← April 20, 2027 edition

arzule

Gong for ecosystem-driven growth

Arzule Quantifies How Much Revenue Your Partners Actually Drive

AISaaSB2BPartnerships

The Macro: Everyone Talks About Partner Revenue, Nobody Can Measure It

Every B2B SaaS company has a partnerships team. These teams manage integrations, co-selling relationships, referral programs, and shared customer accounts. The problem is that nobody can prove what these partnerships are actually worth. When a deal closes, was it because of the sales team, the marketing campaign, or the partner referral? Usually, all three get credit. Nobody knows the real attribution.

This is a measurement problem that the industry has mostly given up on. Revenue attribution from direct channels like ads and outbound email is well-understood. Tools like Gong track sales conversations. Attribution platforms track marketing touchpoints. But partner-influenced revenue sits in a black box. Partnership teams report anecdotal wins and hope the CFO does not ask too many questions.

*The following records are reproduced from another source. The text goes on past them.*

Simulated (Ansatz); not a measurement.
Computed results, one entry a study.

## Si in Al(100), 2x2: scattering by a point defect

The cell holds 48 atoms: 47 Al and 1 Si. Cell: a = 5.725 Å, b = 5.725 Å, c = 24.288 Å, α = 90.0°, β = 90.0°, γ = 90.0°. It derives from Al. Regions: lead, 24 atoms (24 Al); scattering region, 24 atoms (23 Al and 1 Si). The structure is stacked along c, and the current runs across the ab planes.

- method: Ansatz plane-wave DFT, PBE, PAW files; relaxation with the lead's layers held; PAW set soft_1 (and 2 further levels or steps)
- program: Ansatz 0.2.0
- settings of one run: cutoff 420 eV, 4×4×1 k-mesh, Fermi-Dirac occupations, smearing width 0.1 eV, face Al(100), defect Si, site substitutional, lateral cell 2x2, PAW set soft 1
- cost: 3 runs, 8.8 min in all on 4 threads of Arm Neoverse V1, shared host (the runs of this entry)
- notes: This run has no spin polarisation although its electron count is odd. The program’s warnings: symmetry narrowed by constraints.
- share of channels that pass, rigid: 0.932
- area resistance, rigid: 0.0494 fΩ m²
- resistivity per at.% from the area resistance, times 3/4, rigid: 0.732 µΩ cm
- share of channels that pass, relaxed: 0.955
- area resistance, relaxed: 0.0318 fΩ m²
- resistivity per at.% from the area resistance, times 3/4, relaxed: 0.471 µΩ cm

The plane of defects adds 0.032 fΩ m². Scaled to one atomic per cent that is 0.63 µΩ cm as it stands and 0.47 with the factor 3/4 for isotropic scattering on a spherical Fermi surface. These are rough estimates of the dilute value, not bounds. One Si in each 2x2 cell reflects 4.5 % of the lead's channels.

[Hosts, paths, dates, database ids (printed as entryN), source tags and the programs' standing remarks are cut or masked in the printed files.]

The consequence is that partnerships are chronically under-invested. If you cannot measure the ROI, you cannot justify the headcount. If you cannot justify the headcount, the partnerships team stays small. If the partnerships team stays small, the revenue impact stays invisible. It is a vicious cycle that keeps partner-driven growth from reaching its potential.

The Micro: Math Nerds Quantifying the Partner Graph

Jeffrey Lin and Nikhil Reddy founded Arzule. Jeffrey built multi-agent sports betting systems and studied Math and CS at NYU. Nikhil was a quantitative analyst with a Math, Econ, and CS background from UChicago. They are a two-person team from San Francisco, part of YC Winter 2026 with Harshita Arora.

The quantitative backgrounds are important here. Arzule uses probabilistic regression models and influence chains across an ecosystem graph to estimate how much revenue flows through partner relationships. It combines CRM deal outcomes with ecosystem signals like shared customers, integrations, partner referrals, and co-selling activity.

This is not simple attribution. It is a probabilistic model that weighs multiple signals to estimate the counterfactual impact of partnerships. “Would this deal have closed without the partner involvement?” is the question, and Arzule uses data to provide a probabilistic answer.

The Gong comparison in their tagline is apt. Gong made sales conversations measurable. Arzule wants to make partner relationships measurable. If they succeed, every B2B SaaS company with a partnerships program becomes a potential customer.

The Verdict

Arzule is solving a real measurement gap. The problem is well-known, the existing solutions are inadequate, and the founding team has the quantitative chops to build something credible. If the models produce results that partnership leaders can defend to their CFO, the product sells itself.

The risk is data quality. Probabilistic attribution models are only as good as the input data. If CRM data is messy, if partner touchpoints are not tracked, if co-selling activity is not logged, the model outputs will be unreliable. Arzule needs customers with relatively clean data to produce convincing results.

The competitive set includes Crossbeam and Reveal for partner data sharing, and PartnerStack for partner program management. But none of these do quantitative revenue attribution. Arzule is carving out a new category.

In 30 days, I want to see pilot results. Do partnership leaders believe the revenue estimates? In 60 days, the question is whether the numbers are influencing budget decisions. Are partnerships teams getting more resources because Arzule showed the ROI? In 90 days, I want to know about integration depth. The more CRM, product, and partner data Arzule ingests, the better the models get.